Killing Cats, Yellow Vests and Protest Culture in France

Updated: Aug 26, 2019


Recently in France, people are protesting against government's tax raise policy which is an expected reason for many societies. However, the protesters wear yellow vests, as a symbol, which has turned the protests into a public movement and grabbed an international attention for their demands. It seems like symbolizing protests is a cultural reaction in France as Phrygian cap from 1789 and the slogans of 1968 Protests are still commonly known not only in France, but around the world.


Another similar case from French history, was published by Robert Darnton in 1984, “The Great Cat Massacre”. I am thankful Dr. Rappas for encouraging me to read this inspiring cultural history book which allowed me to understand and interpret social events better within a "cultural" perspective. The book analyses “the funniest thing ever” happened in a print shop owned by Jacques Vincent. It was late 1730s Paris and in Rue Saint-Séverin, the workers of the print house massacred their master’s cats with a full enjoyment, according to the notes left by Nicolas Contat who was a worker in the print house.

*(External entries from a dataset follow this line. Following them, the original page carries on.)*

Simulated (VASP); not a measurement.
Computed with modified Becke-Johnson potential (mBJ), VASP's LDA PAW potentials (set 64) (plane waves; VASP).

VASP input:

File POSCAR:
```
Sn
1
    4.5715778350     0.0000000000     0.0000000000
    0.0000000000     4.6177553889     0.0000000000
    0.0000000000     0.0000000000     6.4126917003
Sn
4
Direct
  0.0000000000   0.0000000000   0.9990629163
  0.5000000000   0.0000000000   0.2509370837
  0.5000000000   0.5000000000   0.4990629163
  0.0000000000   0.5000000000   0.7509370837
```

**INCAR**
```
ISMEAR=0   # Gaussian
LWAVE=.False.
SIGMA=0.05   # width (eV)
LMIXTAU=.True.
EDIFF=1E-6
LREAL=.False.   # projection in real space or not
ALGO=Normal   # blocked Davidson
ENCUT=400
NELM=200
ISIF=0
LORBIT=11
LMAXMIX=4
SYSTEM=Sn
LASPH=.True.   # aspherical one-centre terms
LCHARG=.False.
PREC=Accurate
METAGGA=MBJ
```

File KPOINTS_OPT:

In early modern France, killing cats was a usual and common carnival activity. For example, in Burgundy, people tortured cats as kind of a carnival entertainment; cats’ furs were torn while music was being played. This ceremony was called as Faire le chat. Cats were also important figure in the celebration of Saint John the Baptist day, June 24. People had bonfires to jump over, and they danced around them, threw objects into them for magical power, hoping to keep disasters away and obtain good fortune for rest of the year. Cats were also tied up in bags or burned at the stakes in those ceremonies. Even in Paris, people favoured incinerating cats and Courimauds (cour a miaud or cat chasers) of Saint Chamond enjoyed running after a flaming cat through the streets.


However, this common burning cat ceremonies gained a socio-political meaning after the case of Rue Saint-Séverin. The print house workers used massacre of cats as a way of protest against their masters. Clearly, it was a reaction regarding to basic life essentials: work, food and sleep, Darnton says. The workers had lower value than the cats of the masters, so they killed them. Simply, the notes of Nicolas Contat demonstrate that the massacre was a way to express the hatred for the bourgeois, that became commonly known among the workers. The idea behind that was that “The masters love cats; consequently, the workers hate them”.

The protesters’ motive to reach a state order in which workers were not in suffer or at least have more value than masters’ cats. In Contact’s description of the upraise in the print house, there was a golden age when the printers were free and equal members of a republic inspired by a soul of “union and friendship”, fraternite. His claim is that this order was destroyed by the government in favour of the bourgeoise. As a result, the master in the Rue Saint-Séverin had a different life style than his workers: his food, his working hours, the language he spoke were all different. His family members did not work but just had fun time and adopted pets. “Workers apprentices, everyone works. Only the masters and mistresses enjoy the sweetness of sleep”.


Today, President Macron is criticized due to his polices causing increase in gas tax and decline in living standards while he deleted some part of tax burden from big companies such as Total. Also, tax ratio from salaries has reached up to 37% while people possessing 1.300.000 Euro were exempted paying the wealth tax. Some experts have already found out similarities between the Yellow Vests movement and 1789 conditions. However, the reaction way, using a common-usual-simple symbol, also draws a parallel line within French history of protests. The symbol of the French Revolution, as well-known, was Phrygian cap whereas killing cats became a symbol 40-50 years earlier.


Yellow vests are compulsory to keep in vehicles, so it is a common visual object which can be accepted by anyone as much as massacre of cats used to be in early modern France. Therefore, the Yellow Vest protesters build a connection between common people and the movement as massacre of cats did in the 18th century French society. It is hard to claim that they are aware of their eighteenth century ancestors’ protest methods such as killing cats, but 1968 protests, which found a global echo, should be still fresh for the collective memory of French society. Therefore, it does not seem surprising to see similar reactions under similar conditions in France. Symbolizing is a key point in French protesting culture. In another word, this is the way French people protest.


As a consequent of the Yellow Vest protests, the government in France had to step back one more time in the history, so the government decision for the tax rise was cancelled this week. Moreover, newspapers have already published similar protests from Belgium and Germany. Also, an immediate increase in yellow vest sales in Turkey is also reported on social media, an online shopping site applies a discount after the high demand. One more time, obviously, the French protest culture has began influencing people around the world.